Volvo promises 'smart' vehicles by 2016
Posted on 20 May 2013 at 09:03, by Gareth Halfacree
Volvo has announced plans to produce vehicles capable of communicating with one another by 2016, joining the CAR 2 CAR communications project.
Part of a vendor-neutral effort to make transportation more efficient, the CAR 2 CAR project envisions a world where vehicles can transmit useful data to each other regardless of manufacturer or model. Data could include warnings about hazards in the road ahead, traffic flow data or even optimum speed calculations.
The result would be vehicles better able to assist the driver in being both safe and efficient on the road. Data would flow from the front vehicles backwards, allowing those who have not yet seen the hazard in question to receive advanced warning - potentially in time to take an alternative route.
The communications system wouldn't be limited to vehicles, either, with traffic lights and road signs able to transmit their own information. In doing so, it would be possible for the vehicle to vary its speed in order to pass through as many green lights as possible - meaning the driver would get to his or her destination faster without speeding. Those who skim through red lights, meanwhile, would broadcast a signal to nearby vehicles warning them of a possible collision - potentially allowing the cars to get emergency braking systems ready to mitigate impact damage.

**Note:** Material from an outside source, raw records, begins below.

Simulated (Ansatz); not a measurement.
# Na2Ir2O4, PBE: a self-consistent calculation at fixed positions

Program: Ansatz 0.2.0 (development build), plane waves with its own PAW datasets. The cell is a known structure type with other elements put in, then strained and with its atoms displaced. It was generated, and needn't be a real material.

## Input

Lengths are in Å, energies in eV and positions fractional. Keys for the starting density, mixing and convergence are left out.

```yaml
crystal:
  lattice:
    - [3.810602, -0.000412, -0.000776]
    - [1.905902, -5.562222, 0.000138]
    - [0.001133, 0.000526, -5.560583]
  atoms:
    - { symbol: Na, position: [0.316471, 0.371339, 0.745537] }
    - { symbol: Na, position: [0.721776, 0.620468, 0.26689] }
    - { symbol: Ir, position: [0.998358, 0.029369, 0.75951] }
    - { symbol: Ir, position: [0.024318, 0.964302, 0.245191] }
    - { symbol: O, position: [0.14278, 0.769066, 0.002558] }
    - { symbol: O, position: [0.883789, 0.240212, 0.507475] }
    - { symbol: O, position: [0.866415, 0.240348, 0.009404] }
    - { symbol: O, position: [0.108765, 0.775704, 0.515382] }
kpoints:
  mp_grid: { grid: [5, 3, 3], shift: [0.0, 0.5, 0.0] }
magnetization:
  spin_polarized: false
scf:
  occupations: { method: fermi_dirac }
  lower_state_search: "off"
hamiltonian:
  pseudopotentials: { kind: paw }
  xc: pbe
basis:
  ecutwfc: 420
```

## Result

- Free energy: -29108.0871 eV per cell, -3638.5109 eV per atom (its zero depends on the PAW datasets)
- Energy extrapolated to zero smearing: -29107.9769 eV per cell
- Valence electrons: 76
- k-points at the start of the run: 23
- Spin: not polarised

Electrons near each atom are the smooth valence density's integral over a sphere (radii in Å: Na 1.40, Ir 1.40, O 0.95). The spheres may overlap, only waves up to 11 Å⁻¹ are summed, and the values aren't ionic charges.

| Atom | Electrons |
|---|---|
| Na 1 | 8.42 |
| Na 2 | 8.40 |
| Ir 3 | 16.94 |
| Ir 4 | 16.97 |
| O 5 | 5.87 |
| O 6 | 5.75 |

Traffic flow alerts would allow for traffic jams to be detected before they've even properly formed, aggregating information from multiple vehicles to warn of an impending jam and allow those not already involved to find alternative routes. All combined, the systems should improve efficiency, enhance safety and reduce road congestion.
The CAR 2 CAR project has been in progress since 2008, with companies including Volvo, Audi, BMW and Honda working on test systems for the inter-vehicle communications platform.
While Volvo will have a small number of CAR 2 CAR compatible vehicles on the road by 2016, it will take the majority of vehicles receiving support before the system is able to truly demonstrate its capabilities - meaning it could be a while before traffic jams are truly a thing of the past.